Sunday, August 1, 2010

Last Few Days

Well, I was leaving my GRE practice test on Madison & 42nd street and walked straight out into the Pakistan Independence Day parade. It seemed wonderfully cyclical for this to happen in my last week given that the very first day I came to NYC when I got horribly lost and caught up in a Gay Rights parade. The interesting thing about NYC is that it functions as a highly stimulated microcosm of the intercultural nature of all of America. From Gay Rights to Pakistan Independence (and bless poor Pakistan for all the beatings they’ve taken this summer from floods to crashes to simply being in Pakistan), New York makes it impossible to not have an intercultural experience.



However, I truly feel, as someone who has already traveled abroad to Mexico and the UK with parents who’ve been even farther, as someone who can hardly call a night in a gay bar as an intercultural experience and who already enjoys exploring any new restaurant or food or neighborhood I can without qualms or shyness about striking up a conversation with the clerk or the waitress – just today, I tried out this new Indian spice shop called “Spice Corner & Halal Meat,” and just for asking the clerk how his day was going he kept giving me free Indian candies and cookies to try out (it was phenomenal!) – I find it problematic to simply say that my experiences here in NYC (outside of my class work) were somehow more or less intercultural than many of the experiences I’ve had in London or Edinburgh or Dallas or Austin or Monterey or San Antonio or Juarez, Mexico – simply the cultural differences between Texas and New York have been staggering and it has all made me realize just how intercultural America is as a whole and that just speaking with my classmates has taught me more about how to handle and humble myself in the face of other cultures and cultural norms than I ever anticipated. A person could rule this city simply by being polite. I can’t list you all the times I’ve had people thank me or ask where I was from or offer me free things simply for inquiring after their days or for thanking them, talking with them. Also, the pace change is absolutely monstrous. I know I typed a bit about this in a previous blog entry but it really was a relief to hear someone else say what I’d been hoping and wondering and suffering:

The Culture of Rush, of always having to be doing something, is a destructive cycle that is socially reproduced by all New Yorkers – a pressure that if you aren’t constantly moving or checking your watch or doing something or out and about then clearly you are wasting your time and should feel friendless and lonely and pitiable for so sadly pissing away your time.

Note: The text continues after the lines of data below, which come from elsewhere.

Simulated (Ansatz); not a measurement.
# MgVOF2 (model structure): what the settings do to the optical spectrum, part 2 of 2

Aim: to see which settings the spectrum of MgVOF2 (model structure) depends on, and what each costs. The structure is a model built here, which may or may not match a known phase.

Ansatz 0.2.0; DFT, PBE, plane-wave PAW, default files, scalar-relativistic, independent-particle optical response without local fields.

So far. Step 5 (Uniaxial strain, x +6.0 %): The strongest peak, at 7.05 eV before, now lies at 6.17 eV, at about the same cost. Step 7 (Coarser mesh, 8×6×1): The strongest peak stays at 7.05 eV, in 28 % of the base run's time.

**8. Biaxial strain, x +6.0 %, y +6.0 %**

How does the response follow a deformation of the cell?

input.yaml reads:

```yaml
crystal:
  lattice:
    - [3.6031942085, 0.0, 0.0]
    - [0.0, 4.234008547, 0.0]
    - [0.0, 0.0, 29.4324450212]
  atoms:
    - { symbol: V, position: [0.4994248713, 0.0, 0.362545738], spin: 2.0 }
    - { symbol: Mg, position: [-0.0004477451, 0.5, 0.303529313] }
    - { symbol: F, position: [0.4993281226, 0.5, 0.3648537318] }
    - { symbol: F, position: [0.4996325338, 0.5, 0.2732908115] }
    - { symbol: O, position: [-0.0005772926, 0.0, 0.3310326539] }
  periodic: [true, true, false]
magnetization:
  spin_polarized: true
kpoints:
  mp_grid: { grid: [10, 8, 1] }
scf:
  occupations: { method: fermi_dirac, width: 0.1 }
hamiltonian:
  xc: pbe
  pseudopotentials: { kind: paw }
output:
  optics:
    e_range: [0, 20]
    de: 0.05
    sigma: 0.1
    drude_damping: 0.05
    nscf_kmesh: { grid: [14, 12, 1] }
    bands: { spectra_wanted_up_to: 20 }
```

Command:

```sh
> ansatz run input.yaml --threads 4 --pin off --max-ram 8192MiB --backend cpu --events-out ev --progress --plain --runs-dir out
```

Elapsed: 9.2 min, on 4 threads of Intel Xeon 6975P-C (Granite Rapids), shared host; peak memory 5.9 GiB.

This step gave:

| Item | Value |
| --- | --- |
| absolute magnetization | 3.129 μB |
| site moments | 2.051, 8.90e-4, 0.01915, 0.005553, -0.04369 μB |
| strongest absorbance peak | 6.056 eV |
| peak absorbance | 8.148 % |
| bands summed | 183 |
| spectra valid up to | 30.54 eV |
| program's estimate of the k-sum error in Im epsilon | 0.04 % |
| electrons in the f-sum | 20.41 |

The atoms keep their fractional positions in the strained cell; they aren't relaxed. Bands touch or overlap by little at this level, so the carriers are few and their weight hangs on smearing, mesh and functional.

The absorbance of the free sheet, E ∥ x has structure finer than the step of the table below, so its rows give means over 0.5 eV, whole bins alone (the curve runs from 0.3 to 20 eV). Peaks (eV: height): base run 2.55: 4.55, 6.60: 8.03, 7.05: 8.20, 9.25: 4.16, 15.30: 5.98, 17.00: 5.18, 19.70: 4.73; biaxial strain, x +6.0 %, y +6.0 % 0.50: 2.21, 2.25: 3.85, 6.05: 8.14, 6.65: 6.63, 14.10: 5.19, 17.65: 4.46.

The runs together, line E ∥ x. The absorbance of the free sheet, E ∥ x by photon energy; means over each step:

And having always lived in the South, I suppose, and in the suburbs from the suburbs of Durham in North Carolina to Kentucky to Texas, and with my much more laid back parents and the casualness of SU – I was thoroughly unprepared for this change, even with all of my time spent in Austin or Dallas or London – it very much has struck home to me that urban culture is something that must be lived in order to be felt or understood. It has also struck home to me how and why urban environments seem (and usually are) inherently more intercultural than suburban areas. This is really what my entire course has been over, I suppose. Understanding why cultural enclaves exist within urban centers and why the suburbs remain largely white – and it’s all to do with entrapment, redlining, block busting, inherited wealth or inherited poverty, transportation issues, environmental racism, and – a term I actually came up with myself – ecological redlining (along with a whole score of other systematic prejudices). And in this way, I’ve learned, that my urban experience and my intercultural experiences are really inextricably interrelated.

Tomorrow after class I have a meeting with a literary agent (I can’t wait!!) and then we’re going on a class field trip through some parks and neighborhoods – the details aren’t clear yet, but I’ll absolutely be posting about what happens there – and I’m also planning, at some point, to visit a sex shop because, as Dr. G has pointed out to our Paideia cohort before as well as to her Human Sexuality classes, that can be an intercultural experience all on its own. And, to be honest, I’ve never been in one before because it makes me uncomfortable. So, we’ll see what happens.